On February 22, 2016, the city of Charlotte, North Carolina passed the Non-Discrimination Ordinance which, according to the Charlotte City Council, “added marital and familial status, sexual orientation, gender expression and gender identity to the list of protected characteristics in the existing nondiscrimination ordinances.” Little did they know that this act of good faith would lead to a year-long legal battle over the rights of the state and LGBTQ community. Nor did they expect the debate to draw national attention and directly cost the state $630 million as of November 2016.

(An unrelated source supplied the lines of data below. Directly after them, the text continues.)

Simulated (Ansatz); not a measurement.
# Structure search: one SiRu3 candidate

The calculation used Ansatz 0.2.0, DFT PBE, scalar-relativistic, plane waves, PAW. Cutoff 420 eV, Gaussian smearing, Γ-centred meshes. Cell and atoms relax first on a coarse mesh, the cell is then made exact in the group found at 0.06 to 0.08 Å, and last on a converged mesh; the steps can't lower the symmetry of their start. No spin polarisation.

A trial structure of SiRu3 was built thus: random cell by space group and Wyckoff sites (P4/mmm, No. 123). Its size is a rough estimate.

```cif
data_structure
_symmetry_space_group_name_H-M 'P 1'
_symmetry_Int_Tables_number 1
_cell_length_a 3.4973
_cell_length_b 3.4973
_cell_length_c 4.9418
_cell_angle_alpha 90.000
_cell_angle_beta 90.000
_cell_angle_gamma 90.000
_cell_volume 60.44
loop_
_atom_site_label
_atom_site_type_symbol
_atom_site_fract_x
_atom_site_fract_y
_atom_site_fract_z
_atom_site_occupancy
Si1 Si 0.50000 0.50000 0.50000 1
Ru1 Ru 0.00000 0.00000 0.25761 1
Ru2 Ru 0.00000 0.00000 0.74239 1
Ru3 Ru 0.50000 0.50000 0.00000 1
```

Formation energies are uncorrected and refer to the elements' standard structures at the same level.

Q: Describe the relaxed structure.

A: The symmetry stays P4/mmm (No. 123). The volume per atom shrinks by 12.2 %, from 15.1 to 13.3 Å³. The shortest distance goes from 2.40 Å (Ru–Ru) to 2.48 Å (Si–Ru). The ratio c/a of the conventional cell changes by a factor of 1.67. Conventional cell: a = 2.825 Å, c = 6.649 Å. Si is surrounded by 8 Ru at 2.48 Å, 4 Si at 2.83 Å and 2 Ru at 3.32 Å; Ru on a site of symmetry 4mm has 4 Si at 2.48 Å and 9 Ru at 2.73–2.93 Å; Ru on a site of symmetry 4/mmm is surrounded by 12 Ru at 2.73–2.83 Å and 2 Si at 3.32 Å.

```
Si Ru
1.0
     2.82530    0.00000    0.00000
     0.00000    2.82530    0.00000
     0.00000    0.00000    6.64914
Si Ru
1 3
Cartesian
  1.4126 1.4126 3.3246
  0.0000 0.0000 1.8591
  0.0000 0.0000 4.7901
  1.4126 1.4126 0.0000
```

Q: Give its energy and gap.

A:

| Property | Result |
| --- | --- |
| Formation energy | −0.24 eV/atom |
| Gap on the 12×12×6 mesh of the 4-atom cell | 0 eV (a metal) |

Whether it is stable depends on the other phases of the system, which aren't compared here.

The controversy erupted in March 2016 when the state of North Carolina responded to the Charlotte Ordinance by passing the Public Facilities Privacy and Security Act, otherwise known as House Bill 2 (HB2). This bill aimed to remove anti-discrimination protections for LGBTQ individuals and stipulated that individuals use restrooms that correspond to their gender as specified by their birth certificate. What followed was public outcry from the far more liberal city centers, such as Charlotte and Raleigh, as well as from the local, regional and national businesses who disagreed with the implications of the bill.
Within months, major organizations throughout the country began to cancel or relocate projects that had been designated to the state. In May 2016, the NBA removed the All-Star Game from Charlotte, costing the state $106 million. The NCAA and ACC followed suit, moving their championships from North Carolina to Florida, which cost the state $51 million and $40.4 million, respectively. Deutsche Bank and PayPal pulled out expansion plans which would have added $42 million and $109.2 million, respectively. Google Ventures announced that it was placing a moratorium on North Carolina investments despite seeing many life science companies in the Research triangle ripe for venture capital. Additionally, the venture capital piece of Alphabet vowed never to do business in the state, and the real estate group CoStar chose Richmond, Virginia over Charlotte for an expansion plan that would have added 730 jobs and $250 million to the North Carolina economy as a result of HB2. Finally, many major entertainers cancelled performances in the state including Bruce Springsteen, Pearl Jam and Ringo Starr.
Many proponents of HB2, like former North Carolina governor Pat McCrory and former North Carolina Secretary of Commerce John Skvarla, argued that $630 million is almost negligible considering that it constitutes a mere 0.1 percent of North Carolina’s $510 billion GDP. North Carolina’s economy was ranked as second best state by business by Forbes last year, they noted, and the state has gained 5,000 new jobs and around $600 million in new investments since March.
However, These estimates of the impact are shortsighted. They neglect a couple aspects that go well beyond the decisions of larger corporations to stop expanding to the state. In particular, they don’t account for the economic impact of HB2 on small businesses. For example, WUNC 91.5—a local radio station—reported that a small Mediterranean restaurant in Greensboro, NC lost $20,000 in revenue between the decisions of the NCAA and ACC to cancel. Losses like this are incredibly difficult for small businesses to overcome.
A May 2016 study done by the Williams Institute, a UCLA School of Law think tank, estimates that the potential future losses to the North Carolina economy could actually reach nearly $5 billion. The reason that their estimate is considerably higher than the current losses to the economy is that the study includes potential cuts to federal funding for education in the state, which are upwards of $4.8 billion. The new conservative Trump presidency will likely lower this funding, but the number should remain enormous. Furthermore, the study highlights a few more factors that could hurt the state going forward. With over 70 percent of millennials supporting marriage equality, the study mentions, it might become increasingly difficult to recruit young talent from outside the state. Keeping LGBTQ individuals in the state, currently estimated to number 250,000—of which, 22,000 are transgender – and not to mention recruiting LGBTQ talent from outside the state will likely be problematic. Finally, other potential costs include the likely decline of the $1.7 billion tourism industry as well as the high litigation and enforcement costs attributed to implementing and enforcing the bill.
The bathroom battle in North Carolina has implications far greater than the social and political controversies surrounding the issue, and many conservative supporters of HB2 seem to be underestimating the economic impact that it will have. If the Williams Institute’s estimate of $5 billion is correct, the impact of the bill could not be viewed as negligible as this would be roughly 1 percent of the state’s GDP. Furthermore, North Carolina’s reputation as a fast-growing economic boomtown could be greatly jeopardized. For now, however, the battle for the bathroom wages on.